A class for jobject.
The class standard-java-object
is a class for jobject.
Instances of standard-java-object
can be passed to the Java interface functions and callers you define, and returned from Java calls whenever a jobject is needed. Each instance is normally associated with a jobject, which is used by the Java interface.
Apart from accessing the jobject in the instance, the Java interface does not do anything with the class, and makes no assumptions about it. There is no need for the class hierarchy in Lisp to reflect the class hierarchy in Java.
You can define your own classes that inherit from standard-java-object
as well as other classes using standard defclass. Alternatively, you can tell the importing interface to define classes. There is no obvious advantage for using the latter.

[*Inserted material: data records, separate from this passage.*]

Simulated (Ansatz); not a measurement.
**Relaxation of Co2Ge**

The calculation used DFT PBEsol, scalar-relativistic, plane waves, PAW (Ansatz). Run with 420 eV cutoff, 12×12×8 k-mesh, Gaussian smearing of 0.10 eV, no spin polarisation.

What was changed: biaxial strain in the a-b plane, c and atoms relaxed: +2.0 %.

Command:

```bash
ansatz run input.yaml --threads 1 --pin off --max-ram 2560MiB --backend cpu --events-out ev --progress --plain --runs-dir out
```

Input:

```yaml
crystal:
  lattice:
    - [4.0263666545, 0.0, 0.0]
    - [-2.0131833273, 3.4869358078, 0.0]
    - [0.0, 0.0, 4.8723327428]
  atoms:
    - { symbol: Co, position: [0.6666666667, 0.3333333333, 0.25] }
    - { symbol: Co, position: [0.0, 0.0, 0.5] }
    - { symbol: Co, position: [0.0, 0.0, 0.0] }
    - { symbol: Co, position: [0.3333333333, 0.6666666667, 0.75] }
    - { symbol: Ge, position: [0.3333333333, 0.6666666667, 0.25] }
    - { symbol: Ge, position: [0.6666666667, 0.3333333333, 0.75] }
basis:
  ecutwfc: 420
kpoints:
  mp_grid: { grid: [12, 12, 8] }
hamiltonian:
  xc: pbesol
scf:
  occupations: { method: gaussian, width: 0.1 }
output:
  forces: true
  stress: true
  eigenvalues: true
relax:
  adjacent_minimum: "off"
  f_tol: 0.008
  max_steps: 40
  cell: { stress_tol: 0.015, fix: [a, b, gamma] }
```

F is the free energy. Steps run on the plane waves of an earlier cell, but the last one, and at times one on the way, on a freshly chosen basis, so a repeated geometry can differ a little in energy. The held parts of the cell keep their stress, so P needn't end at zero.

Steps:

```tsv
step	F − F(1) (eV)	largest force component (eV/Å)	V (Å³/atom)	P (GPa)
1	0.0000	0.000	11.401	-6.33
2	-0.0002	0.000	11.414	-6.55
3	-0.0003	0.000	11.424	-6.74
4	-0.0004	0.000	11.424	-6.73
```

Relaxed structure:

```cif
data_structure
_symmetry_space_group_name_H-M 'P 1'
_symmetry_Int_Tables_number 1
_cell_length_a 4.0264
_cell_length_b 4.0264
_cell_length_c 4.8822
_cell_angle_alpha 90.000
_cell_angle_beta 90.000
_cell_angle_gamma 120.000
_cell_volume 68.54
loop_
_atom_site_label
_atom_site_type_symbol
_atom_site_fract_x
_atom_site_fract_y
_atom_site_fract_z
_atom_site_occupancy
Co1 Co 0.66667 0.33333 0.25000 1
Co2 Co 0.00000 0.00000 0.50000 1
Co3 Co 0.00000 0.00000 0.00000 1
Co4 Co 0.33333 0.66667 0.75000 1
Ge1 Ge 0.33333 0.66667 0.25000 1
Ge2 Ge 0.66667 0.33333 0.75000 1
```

The jobject slot defaults to nil
, which the Java interface interprets as an invalid value. Your code needs to do something to set it. One option is to set it explicitly using the accessor java-instance-jobject
. When you do that, the object must be a jobject, but the interface does not put any other restrictions. As long as it fits with the logic of your program, an instance of any Lisp class can hold a jobject of any Java class.
The other way to set the jobject slot is to use one of the interface functions that does it implicitly. This include the functions make-java-instance, create-instance-jobject and create-instance-jobject-list, and the :construct
keyword argument to make-instance.
The :construct
keyword is processed by an :after
method of cl:initialize-instance
on standard-java-object
. When :construct
is supplied, it needs to be either a list (possibly nil
) of arguments for the constructor, or t
, which means use default-constructor-arguments to get the argument list. The method then calls create-instance-jobject-list with the instance and the arguments to set create and set the jobject.
Additionally, the instance that is returned by create-instance-from-jobject also has the jobject.
When you pass :construct t
, the call to default-constructor-arguments happens inside cl:initialize-instance
, before all the cl:initialize-instance
methods were called (the actual order of calls is the standard order). That means that if default-constructor-arguments depends on some values in the instance that may be set by an cl:initialize-instance
method of another class, it may not work properly. You can avoid this problem by not passing the keyword :construct
and instead using create-instance-jobject-list on the result of make-instance.
The interface for setting the jobject implicitly requires an association from the CLOS class name to the constructor, by using define-java-constructor or setup-java-constructor with the class-symbol argument.
create-instance-from-jobject requires an association from the Java class name to the CLOS class name, which is created by record-java-class-lisp-symbol.